When Apple launches iMessage, a free alternative to traditional text messaging, it could have a damaging impact on mobile carriers.
The carriers still charge outrageous fees for texting – as much as 20 cents per message. Of course, anyone who texts regularly most likely has an unlimited texting plan for about $20 per month.
But that $20 is not insignificant when added to all the other line-item charges customers have to deal with these days, and many would prefer to scrap that fee altogether.
After all, there have been alternatives to texting since the last century. Phones with a data plan are able to send instant messages through Google Talk, Skype, AOL Instant Messenger, Windows Live Messenger, and others.
And not to be forgotten, it’s simple to send and received e-mails from pretty much any phone these days.
However, texting remains the only real way to send messages to people through a phone number rather than a sceen name or e-mail address, and they can be sent and received without mobile data.

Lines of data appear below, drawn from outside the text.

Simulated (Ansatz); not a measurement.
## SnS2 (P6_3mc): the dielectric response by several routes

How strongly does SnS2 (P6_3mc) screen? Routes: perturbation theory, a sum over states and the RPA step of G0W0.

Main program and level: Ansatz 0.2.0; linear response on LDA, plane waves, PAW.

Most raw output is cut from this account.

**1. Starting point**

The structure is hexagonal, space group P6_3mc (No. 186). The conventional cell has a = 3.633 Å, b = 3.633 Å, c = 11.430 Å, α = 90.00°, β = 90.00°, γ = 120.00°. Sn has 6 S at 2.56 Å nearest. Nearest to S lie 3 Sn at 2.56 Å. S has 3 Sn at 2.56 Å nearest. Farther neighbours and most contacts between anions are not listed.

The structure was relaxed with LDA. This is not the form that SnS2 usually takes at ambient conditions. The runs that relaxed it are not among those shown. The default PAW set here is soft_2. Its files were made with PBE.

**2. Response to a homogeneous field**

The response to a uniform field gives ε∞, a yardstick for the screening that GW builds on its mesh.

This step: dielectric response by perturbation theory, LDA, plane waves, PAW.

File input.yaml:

Apple’s iMessage platform, expected to be revealed this week, cannot offer those amenities, but it will allow users to send messages over Wi-Fi and mobile data networks, with an aesthetic that looks like texting on an iPhone, and with technology that can send the messages instantly.
But for a company like Verizon, which gets $7 billion a year in revenue from texting fees, it could be a real killer.
So in the end, it could mean higher calling plan prices and charges for mobile data, but clearly the idea of old-school texting is starting to look out of date.